I will meet you there … Exodus 25:22
I wish that things worked more like they are described in the Torah.
As I reintegrate myself into the life of Temple Micah after my month of sabbatical time, I find myself reflecting on the experience and impact of this sacred time for me. I always feel as if being given the gift of this time, I need to use it wisely and well. It is not given to me by the community as vacation time – where I just relax, have fun and get away from it all. I endeavor for this time to be spiritually reflective and nourishing. And yet, I wish it could go like things are described in Torah.
In Torah this week, Moses and the Israelites are given a detailed plan as to how to construct the setting and context for them to encounter, to MEET, the divine. The designs for the Mikdash (sacred place or sanctuary) are laid out in great detail. Once Moses and company complete the instructions — almost as if they are marking a very concrete ‘X’ on the right time and place – God says: No-ah-d-tee/נוֹעַדְתִּ֣י/ I will MEET you … right there!
I am still working on finding, crafting and understanding the exact instruction manual that will secure me such a regular and definitive time and place to MEET up with the divine. Finding this divine meeting place and time is a far more imperfect science than implied in our sacred text. I think that the story of constructing the Mikdash points to elements of the formula … intention, increased awareness, setting aside special times and spaces, imbuing them with a sense of the sacred. And yet, securing such divine encounters are more art than science, more mystery than measurement.

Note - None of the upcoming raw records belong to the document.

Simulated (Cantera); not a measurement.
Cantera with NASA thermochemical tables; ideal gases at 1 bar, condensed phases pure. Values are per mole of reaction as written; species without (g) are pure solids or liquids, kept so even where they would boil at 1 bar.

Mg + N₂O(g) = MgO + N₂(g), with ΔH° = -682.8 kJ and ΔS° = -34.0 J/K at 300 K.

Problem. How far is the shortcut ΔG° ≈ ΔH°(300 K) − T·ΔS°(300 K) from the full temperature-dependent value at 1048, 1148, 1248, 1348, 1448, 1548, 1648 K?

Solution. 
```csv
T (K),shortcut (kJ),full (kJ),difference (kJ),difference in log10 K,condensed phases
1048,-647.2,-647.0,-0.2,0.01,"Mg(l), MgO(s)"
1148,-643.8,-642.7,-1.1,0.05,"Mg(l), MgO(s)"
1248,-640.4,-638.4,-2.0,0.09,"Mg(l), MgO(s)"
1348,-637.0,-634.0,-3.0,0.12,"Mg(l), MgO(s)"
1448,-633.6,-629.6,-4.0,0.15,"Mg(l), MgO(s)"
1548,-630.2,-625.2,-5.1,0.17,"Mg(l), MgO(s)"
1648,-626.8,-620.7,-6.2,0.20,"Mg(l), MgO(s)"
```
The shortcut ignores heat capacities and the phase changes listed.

I would have loved to follow the directions and determine where I might so clearly MEET up with the Divine. Alas, during my sabbatical time the nature of my divine MEET-ups were not as simple, clear and ordered in our sacred text. However, there were hints and glimpses of hearing those moments that the universe may have been calling out to me: No-ah-d-tee/נוֹעַדְתִּ֣י/ I will MEET you. They were enough to remind and challenge me to make sure that I keep working on planning, crafting and preparing for more Mikdash moments – all of the time, sabbatical or not; ‘religious’ or not … that lead to some kind of MEET up with that divine, sacred and holy essence of being.